Scenario two has a major financial institution imploding in a very visible way over the next two weeks. If somebody like Bear Stearns or Lehman Brothers were forced to file bankruptcy because of the subprime exposure it would be lights out for the market. That would be a doomsday scenario for the financial sector. Nobody would trust any bank or broker for several quarters to come. The debt wreck from early August would look like a fender bender compared to the global train wreck a major bankruptcy would cause. Since that kind of financial sickness would be hard to contain the odds are good somebody with deep pockets would find out before it was made public. By shorting the indexes with these monster positions they would avoid any specific scrutiny from zealous regulators. "Heck sir, we just thought the market was looking weak and got lucky I guess." It has even been suggested that whichever bank/brokerage is in trouble placed the bet themselves to profit from the beating their stock will take when the truth comes out. Coincidentally BSC and LEH both report earnings on Sept-13th. Is that a clue?

Scenario three has Bernanke and the gang holding fast to the inflation story and not cutting rates on the 18th. Personally I think this would cause another market dip but nothing as potentially dangerous as the first two scenarios. Definitely not enough of a drop to justify $5 billion in risk in one trade.

Scenario four would be a cash strapped bank or fund shorting both sides to raise cash they hope they can pay back in 3-weeks. If they could not pay when those options expire that would be another massive problem for the markets to digest.

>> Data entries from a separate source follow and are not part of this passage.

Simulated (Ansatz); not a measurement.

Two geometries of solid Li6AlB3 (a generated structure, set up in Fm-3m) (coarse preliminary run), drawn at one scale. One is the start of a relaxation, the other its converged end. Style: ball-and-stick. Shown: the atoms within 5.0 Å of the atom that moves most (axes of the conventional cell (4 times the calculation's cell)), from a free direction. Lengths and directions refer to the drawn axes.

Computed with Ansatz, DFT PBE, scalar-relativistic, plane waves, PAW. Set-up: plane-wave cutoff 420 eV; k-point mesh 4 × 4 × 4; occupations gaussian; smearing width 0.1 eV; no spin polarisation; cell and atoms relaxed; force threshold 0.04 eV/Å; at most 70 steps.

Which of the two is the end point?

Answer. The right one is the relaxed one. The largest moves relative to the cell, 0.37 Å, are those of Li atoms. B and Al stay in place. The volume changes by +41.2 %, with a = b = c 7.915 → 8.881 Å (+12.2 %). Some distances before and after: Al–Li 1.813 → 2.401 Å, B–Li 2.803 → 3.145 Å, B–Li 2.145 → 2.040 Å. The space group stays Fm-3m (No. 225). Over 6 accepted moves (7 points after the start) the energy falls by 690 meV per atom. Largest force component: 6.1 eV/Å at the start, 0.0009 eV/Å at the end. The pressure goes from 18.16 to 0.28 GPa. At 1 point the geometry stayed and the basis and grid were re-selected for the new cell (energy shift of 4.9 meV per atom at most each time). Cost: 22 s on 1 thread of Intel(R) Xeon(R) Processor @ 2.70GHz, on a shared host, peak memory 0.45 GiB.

Whoever made that trade is looking at something around $1 million in transaction costs not counting any increased premiums from increased volatility surrounding any event. They could easily be looking at $2-$5 million in shrinkage regardless of how the trade turns out. If it was a directional trade and the market goes against them it could easily cost $100 million or so just to exit. Of course what is $100 million when you can afford to wager $5 billion?

I have no clue as to the motive for the trade or even if the facts circulating around the trading desks regarding the trade are true. I can look at an option chain and that open interest still exists on those strikes so somebody is still in the game, somebody with a lot riding on SPX options. Somebody that might just be able to stimulate that crash by a few well-placed program trades to speed things on their way. I look at it this way. This is a perfect chance to follow the money. There is a monster bet on the table and every scenario is bearish to some extent regardless of which one is true. I am going to move my few meager chips to their side of the table on the very good chance they probably know a lot more than we do about future events.